Tuesday, January 19, 2010

Jobless "recovery"

Now that the senatorial election in Massachusetts has tossed Obama's lame-ass health care bill into the toilet, nothing will help the Democrats but some aggressive action against the bankers. How can that be done, considering that Wall Street is a major funder of candidates of both parties?

Beats me. Frankly, I see the plutocracy remaining firmly in control. As you may have noticed, I tend to be bearish on America.

Shit.

Here's why the recovery is jobless:
  1. Productivity — When employers figure out that they can get more work out of decreasing numbers of desperate workers, that's exactly what they do. In case you haven't noticed, that's exactly what they're doing now. Why hire more?
  2. Low Interest Rates — The low rates now being maintained by the Fed are supposedly going to make it easier for businesses to borrow, expand, and hire more workers. Nope, not quite. Low interest rates make it easier for businesses to afford the machines that replace workers. Why spend money on some smelly, angry guy who wants health insurance when you can have a machine that demands nothing?
  3. That Whole Globalization Thing — Maybe you can train an out-of-work factory worker to be a telephone customer service representative, but cost-benefit analysis still will send the business to Mumbai or Calcutta. The whole argument that better education will improve the American economy is crap, because, whatever it is, we can't do it for less then they can.
So where do the jobs come from in this "recovery?" Beats me — and if the jobs are scarce and pay minimum wage, who has money to buy the services (we can pretty much forget about goods, except for export) the alleged recovery will produce? The Chinese? Maybe we could retrain unemployed Midwest factory workers to speak Chinese, so they can work the telephones for Chinese collection agencies.

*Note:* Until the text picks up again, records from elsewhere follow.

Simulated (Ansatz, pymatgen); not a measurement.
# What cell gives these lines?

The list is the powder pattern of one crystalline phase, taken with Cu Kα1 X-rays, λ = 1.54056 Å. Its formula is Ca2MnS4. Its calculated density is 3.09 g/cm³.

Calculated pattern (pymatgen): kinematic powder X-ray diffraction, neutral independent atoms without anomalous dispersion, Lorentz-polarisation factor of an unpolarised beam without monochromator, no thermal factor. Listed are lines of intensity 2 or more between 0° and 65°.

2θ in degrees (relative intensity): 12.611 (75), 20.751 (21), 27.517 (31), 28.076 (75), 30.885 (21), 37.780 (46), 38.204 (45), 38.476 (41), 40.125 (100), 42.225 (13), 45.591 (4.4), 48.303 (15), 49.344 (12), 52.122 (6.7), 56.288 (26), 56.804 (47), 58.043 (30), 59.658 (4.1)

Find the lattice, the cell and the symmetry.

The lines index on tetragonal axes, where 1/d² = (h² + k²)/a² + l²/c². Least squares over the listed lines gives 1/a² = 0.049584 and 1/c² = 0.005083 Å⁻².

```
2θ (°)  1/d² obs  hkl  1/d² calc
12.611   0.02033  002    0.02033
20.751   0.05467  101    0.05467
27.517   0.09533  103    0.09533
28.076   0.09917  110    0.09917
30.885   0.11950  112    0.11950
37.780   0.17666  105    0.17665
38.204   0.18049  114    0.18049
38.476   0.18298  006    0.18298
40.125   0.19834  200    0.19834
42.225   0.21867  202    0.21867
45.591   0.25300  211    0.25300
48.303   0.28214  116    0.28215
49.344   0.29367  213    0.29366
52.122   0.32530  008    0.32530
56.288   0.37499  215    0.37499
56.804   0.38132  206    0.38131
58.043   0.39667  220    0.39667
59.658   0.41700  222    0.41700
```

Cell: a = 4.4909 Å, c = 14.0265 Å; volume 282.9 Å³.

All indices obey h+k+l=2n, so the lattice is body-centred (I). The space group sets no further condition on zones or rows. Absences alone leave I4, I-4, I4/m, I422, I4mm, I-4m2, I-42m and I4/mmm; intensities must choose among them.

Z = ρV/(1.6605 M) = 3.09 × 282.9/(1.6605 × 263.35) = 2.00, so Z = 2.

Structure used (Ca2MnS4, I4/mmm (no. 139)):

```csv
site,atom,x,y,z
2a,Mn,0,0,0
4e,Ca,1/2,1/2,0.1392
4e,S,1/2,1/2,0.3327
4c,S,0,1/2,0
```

Nah. The Indians will get those jobs.

So what is a cafe au lait president who promised change and so far has delivered just more and more of the same to do?

Me, I'd start by firing Larry Summers, Tim Geithner, and anybody else who ever was attached to Robert Rubin's teats. I'd replace Summers with Joseph Stiglitz. As for Treasury, Paul O'Neill would be a pretty amusing choice, and could help Our President continue his idiotic pretense of seeking bipartisanship.

Frankly, I don't think the Democrats have the guts to enact health care reform via reconciliation, so unless one of those oddball Republican women from Maine crosses over to the "dark" side, health care reform is as good as dead. All that's left to rescue Democratic candidates in 2011 is a really hard, stinging slap at Big Finance — accompanied by a lot of rhetoric about Republicans sucking Wall Street's balls. Since the Republicans will be sucking Wall Street's balls, the only obstruction to using this approach will be the difficulty Democrats will have disentangling Wall Street's balls from their own tonsils.

If you're looking for work — good luck. If you need health care and don't have insurance — good luck. What the hell — if you're living in contemporary America, good luck! You'll need it.